Sometimes, you don’t just want a steak, you desire one; a beautiful, thick, juicy steak, that perfect cut, cooked just on the blue side of rare. It melts in your mouth and, with each mouthful, transports you to a place of epic, epicurean delight.
Sometimes, you just want an Ikea hot dog.
If Inside is that steak, if Titanfall 2 is that steak, if Overwatch is that steak, then Tennis in the Face is the hotdog.
It’s not something you’ll think about all day as you go about your menial life. It is, though, something you’ll grab out of sheer convenience when you’re up to you neck in arguing families and stylishly Swedish flat packed wardrobes. It’s instantly enjoyable, instantly disposable, and instantly forgettable. But when it’s in your hand, mustard dripping onto the cardboard-encased Askvoll as you wheel the trolley through the car park, you’re glad to have it.

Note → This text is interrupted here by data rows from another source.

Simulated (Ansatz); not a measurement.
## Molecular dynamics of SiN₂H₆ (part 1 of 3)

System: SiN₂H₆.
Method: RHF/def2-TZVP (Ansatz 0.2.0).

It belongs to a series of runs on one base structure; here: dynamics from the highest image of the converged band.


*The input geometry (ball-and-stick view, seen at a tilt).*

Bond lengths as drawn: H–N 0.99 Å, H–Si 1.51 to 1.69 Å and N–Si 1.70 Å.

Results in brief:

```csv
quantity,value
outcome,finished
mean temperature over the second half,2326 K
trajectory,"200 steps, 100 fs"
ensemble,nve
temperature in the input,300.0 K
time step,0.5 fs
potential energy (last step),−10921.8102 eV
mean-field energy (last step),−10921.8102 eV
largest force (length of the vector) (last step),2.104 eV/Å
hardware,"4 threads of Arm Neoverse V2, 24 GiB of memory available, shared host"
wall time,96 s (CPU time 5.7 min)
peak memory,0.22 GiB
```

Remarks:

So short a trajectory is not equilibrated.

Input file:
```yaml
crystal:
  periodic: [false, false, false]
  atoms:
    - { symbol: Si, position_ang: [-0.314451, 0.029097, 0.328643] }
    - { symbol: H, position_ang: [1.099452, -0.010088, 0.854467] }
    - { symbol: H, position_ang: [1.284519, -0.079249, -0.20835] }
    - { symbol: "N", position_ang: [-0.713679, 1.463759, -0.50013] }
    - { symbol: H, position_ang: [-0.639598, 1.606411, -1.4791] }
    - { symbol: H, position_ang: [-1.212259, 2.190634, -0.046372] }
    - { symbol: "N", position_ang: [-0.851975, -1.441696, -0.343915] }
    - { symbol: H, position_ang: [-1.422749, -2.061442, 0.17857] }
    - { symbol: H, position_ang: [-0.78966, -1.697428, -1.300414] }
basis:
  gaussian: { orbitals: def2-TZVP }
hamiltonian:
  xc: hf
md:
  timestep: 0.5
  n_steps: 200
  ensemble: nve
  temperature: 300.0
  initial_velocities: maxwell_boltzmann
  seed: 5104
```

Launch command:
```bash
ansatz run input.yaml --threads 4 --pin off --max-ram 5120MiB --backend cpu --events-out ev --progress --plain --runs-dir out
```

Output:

Tennis in the Face is a bouncer-game – think Angry Birds and you’re in the right area – and star of the show is Pete Pagassi, a washed up tennis pro hell-bent on exacting revenge upon the manufacturer of energy drink Explodz. As back stories go, and as unnecessary as one is in this kind of game, developer 10tons has done a masterful job of creating fun characters, a humorous story, and a better-than-real-life energy drink.
Playing Tennis in the Face is pretty much as you’d expect – it’s almost exactly unlike Wimbledon. Aim your tennis serve, easy enough thanks to the visible aiming line, and let fly, your shot bouncing around the level for several seconds, causing mayhem. The aim (pun intended) is to knock out all the enemies on each platform-filled level in as few shots as possible. Knock them all down with a single shot and you’ll score a bonus.
This simple premise is played out over more than a hundred levels of joyous chain-reaction-filled fun. More convoluted levels, full of obstacles that can help – exploding cans of Explodz, containers full of tennis balls, heavy lumps of scrap metal – and hinder (panes of glass that destroy your tennis ball and end your shot chief amongst them) await. Each level completed fills in the city map and moves you one step closer to destroying Explodz once and for all.
Clearly, Tennis in the Face is a mobile game. That’s fine. We’re a broad church and we don’t discriminate. It’s a puzzler that’s not too puzzley, and it offers up its bouncing balls of joy in conveniently bite-sized servings, just as a good mobile game should. Chances are, though, settled down on the couch with a steaming mug of tea and controller in hand, you’ll spend more time in a single session with this game than you ever would in the queue at the post office. Not all ports of mobile games stand up to that kind of scrutiny, but Tennis in the Face does.
Tennis in the Face tries very hard to be a really, really good game about hitting clowns, hipsters, lawyers, security guards and scientists in the face with a tennis ball. And it succeeds. It does everything right. There are no annoying unskippable cut scenes, everything’s explained, the humour doesn’t grate, it looks pretty, and there are enough neat touches to let you know that some real pride has been taken in getting everything just right. If this was all games could be, then this would be a perfect game. We know, though, that games can be so much more. But they don’t always need to be.
The point here is that not everything needs to be Inside, or Titanfall 2, or Overwatch. Sometimes, something needs to be the hotdog. Tennis in the Face is the hotdog and, if you don’t mind, I’m going back for seconds.
Tennis in the Face is available from the Store, priced £3.99.
10tons serves up bouncy, explodey fun.
“You clearly liked the game – why have you only given it a 7?”
Here’s the thing. Tennis in the Face is the very best game about hitting people in the face with a tennis ball we’ve ever played. It’s probably the best ragdoll-physics-bouncer game we’ve ever played – please don’t be Angry with us, Birds. It’s hard to think of ways the game could be improved upon, without it being a different game.
As a game, though, how does it measure up against all the other games ever made? Well, that’s clearly a ridiculous question. But that’s what the score at the bottom of a review has come to mean to many people. So here it is. Tennis in the Face gets a 7 out of 10. But it’s only four quid, so go and buy it.